Top developer makes case for DRR

Source(s): United Nations Office for Disaster Risk Reduction - Regional Office for Asia and Pacific United Nations Office for Disaster Risk Reduction - Office in Incheon for Northeast Asia and Global Education and Training Institute for Disaster Risk Reduction
Hans Sy: ‘We need to convince business of the opportunity to create value in markets with products that address disaster risk.’ (Photo: UNISDR)

Hans Sy: ‘We need to convince business of the opportunity to create value in markets with products that address disaster risk.’ (Photo: UNISDR)

MANILA, 16 June 2014 – The head of one of the world’s leading property developers today called on business enterprises to take advantage of new market opportunities in products and services that address disaster risk reduction.

The President of SM Prime, Mr Hans Sy, told a forum of 60 Philippines private enterprises that forging mutually beneficial public-private partnerships was good for business, good for the community and good for national resilience.

“We need to bridge the gap in understanding and convince business owners of the need to move beyond basic continuity planning, and to consider the opportunity to create value in markets with products that address disaster risk and the important role of public-private sector partnership in disaster recovery,” Mr Sy told the Manila forum, titled “The Business Case for Disaster Risk Reduction”.

“The impacts of disasters have become a growing concern not only with the government but especially for us in the private sector. We have all suffered from the devastating effects of disasters.”

The seminar was hosted at the SM Mall of Asia complex, which is built on reclaimed land on the Bay of Manila. The company estimates up to 30 per cent of the overall project budget was related to resilience measures. Since 2006, the site has survived intact 50 typhoons, four earthquakes and two floods from monsoon storms.

Mr Sy, who is a member of the Private Sector Advisory Group of the UN Office for Disaster Risk Reduction (UNISDR), said the country’s two major disasters of 2013 – the earthquake in Bohol and Typhoon Haiyan (known as Yolanda in the Philippines) – had revealed both challenges and “great opportunities”.

“We have to address disaster assistance and mitigation issues in a holistic approach … It has become a business case for all of us. We in the private sector play an important role not only with our own businesses, but also with our partners, our employees and the communities we serve,” said Mr Sy.

The Executive Director of the Philippines National Disaster Risk Reduction Management Council of the Office of Civil Defence, Under-Secretary Alexander Pama, echoed Mr Sy’s call for stronger partnership between business and government on what he described as “the imperative of disaster risk reduction”.

“I reach out to you (the private sector) so that we strengthen our strategic convergence to mitigate the impacts of man-made and natural calamities. I am confident that the Philippines is about to turn the corner and that we will make our country, our people, indeed our whole nation more resilient to disasters,” Under-Secretary Pama said.

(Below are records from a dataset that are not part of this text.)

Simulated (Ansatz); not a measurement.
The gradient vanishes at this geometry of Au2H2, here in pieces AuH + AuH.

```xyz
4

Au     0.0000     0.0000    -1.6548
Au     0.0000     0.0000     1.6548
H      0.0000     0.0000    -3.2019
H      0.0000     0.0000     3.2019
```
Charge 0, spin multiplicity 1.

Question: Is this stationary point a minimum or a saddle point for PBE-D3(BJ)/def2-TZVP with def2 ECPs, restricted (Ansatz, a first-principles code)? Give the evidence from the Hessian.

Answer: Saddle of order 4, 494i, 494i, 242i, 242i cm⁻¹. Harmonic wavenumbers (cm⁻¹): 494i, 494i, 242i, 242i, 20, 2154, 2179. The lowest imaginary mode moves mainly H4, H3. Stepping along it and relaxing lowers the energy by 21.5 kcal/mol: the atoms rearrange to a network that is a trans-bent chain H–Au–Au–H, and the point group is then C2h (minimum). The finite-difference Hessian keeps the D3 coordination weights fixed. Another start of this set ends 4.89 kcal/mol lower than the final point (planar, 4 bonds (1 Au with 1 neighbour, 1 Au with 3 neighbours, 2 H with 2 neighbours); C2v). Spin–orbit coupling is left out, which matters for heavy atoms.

The Director of the Philippines Institute of Volcanology and Seismology, Mr Renato Solidum, gave a brief history lesson to remind business representatives of the value of stronger disaster risk management. He used the example of the Manila cathedral, built in 1571, which had suffered earthquake damage in the years 1600, 1645 and 1863.

Mr Solidum also recalled the 1968 Casiguran earthquake, which had a 7.3 magnitude and an epicenter 220km north-east of the capital, and caused the six-storey Ruby Tower building to collapse in Manila killing 268 people and injuring 260.

The forum attracted a range of private sector enterprises from local businesses to multinationals, from a variety of sectors that included power, utilities, retail, and construction. The seminar is being hosted by SM Prime and led by UNISDR’s Global Education Training Institute (GETI), based in Incheon, Republic of Korea, with the support of the International Recovery Platform.